Intel® Trace Analyzer and Collector User and Reference Guide

ID 767272
Date 10/31/2024
Public
Document Table of Contents

Analyzing the Results

For interactive debugging, you should start the application so that stderr is printed to a console window. Then you can follow which errors are found while the application is running and start analyzing them without having to wait for it to complete. If critical errors are found early, you can abort the run, fix the problem and restart. This ensures a much faster code and test cycle than a post-mortem analysis.

The output for each error varies, depending on the error: only the relevant information is printed, thus avoiding the need to manually skip over irrelevant information. In general, Intel® Trace Collector starts with the error name and then continues with a description of the failure.

For each MPI call involved in the error the MPI parameters are dumped. If PC tracing is enabled (see PCTRACE), Intel Trace Collector also provides a backtrace of source code locations for each call. For entities like requests, the involved calls include the places where a request was created or activated. This helps to track down errors where the problem is not at the place where it is detected.
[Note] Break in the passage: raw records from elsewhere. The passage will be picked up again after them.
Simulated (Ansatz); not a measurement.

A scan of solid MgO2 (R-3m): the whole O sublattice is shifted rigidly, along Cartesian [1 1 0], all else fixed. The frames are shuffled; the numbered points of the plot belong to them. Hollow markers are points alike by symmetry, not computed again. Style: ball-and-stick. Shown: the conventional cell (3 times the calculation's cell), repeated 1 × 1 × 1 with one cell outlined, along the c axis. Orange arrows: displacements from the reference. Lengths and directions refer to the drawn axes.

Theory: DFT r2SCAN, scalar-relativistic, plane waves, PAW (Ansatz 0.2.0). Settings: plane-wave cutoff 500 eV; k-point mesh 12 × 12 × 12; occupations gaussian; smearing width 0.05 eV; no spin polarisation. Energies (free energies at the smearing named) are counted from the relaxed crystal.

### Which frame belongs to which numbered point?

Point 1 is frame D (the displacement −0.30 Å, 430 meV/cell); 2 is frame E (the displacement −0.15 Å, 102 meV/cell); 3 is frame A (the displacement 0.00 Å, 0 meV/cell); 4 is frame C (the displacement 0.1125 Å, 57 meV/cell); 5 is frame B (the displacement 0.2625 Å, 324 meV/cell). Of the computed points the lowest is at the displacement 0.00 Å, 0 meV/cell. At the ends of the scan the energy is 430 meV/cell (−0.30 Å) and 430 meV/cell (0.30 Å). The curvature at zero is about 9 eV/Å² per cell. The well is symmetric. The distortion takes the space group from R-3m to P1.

Because multiple processes might print errors concurrently, each line is prefixed with a tag that includes the rank of the process in MPI_COMM_WORLD which reports the problem. MPI applications which use process spawning or attachment are not supported, therefore that rank is unique.

When the application terminates, Intel Trace Collector does further error checks (for example, unfree resources, pending messages).

Notes:
  • If any process is killed without giving it a chance to clean up (that is, by sending it a SIGKILL), this final step is not possible.
  • Sending a SIGINT to mpiexec through kill or pressing CTRL-C will cause Intel MPI Library to abort all processes with such a hard SIGKILL.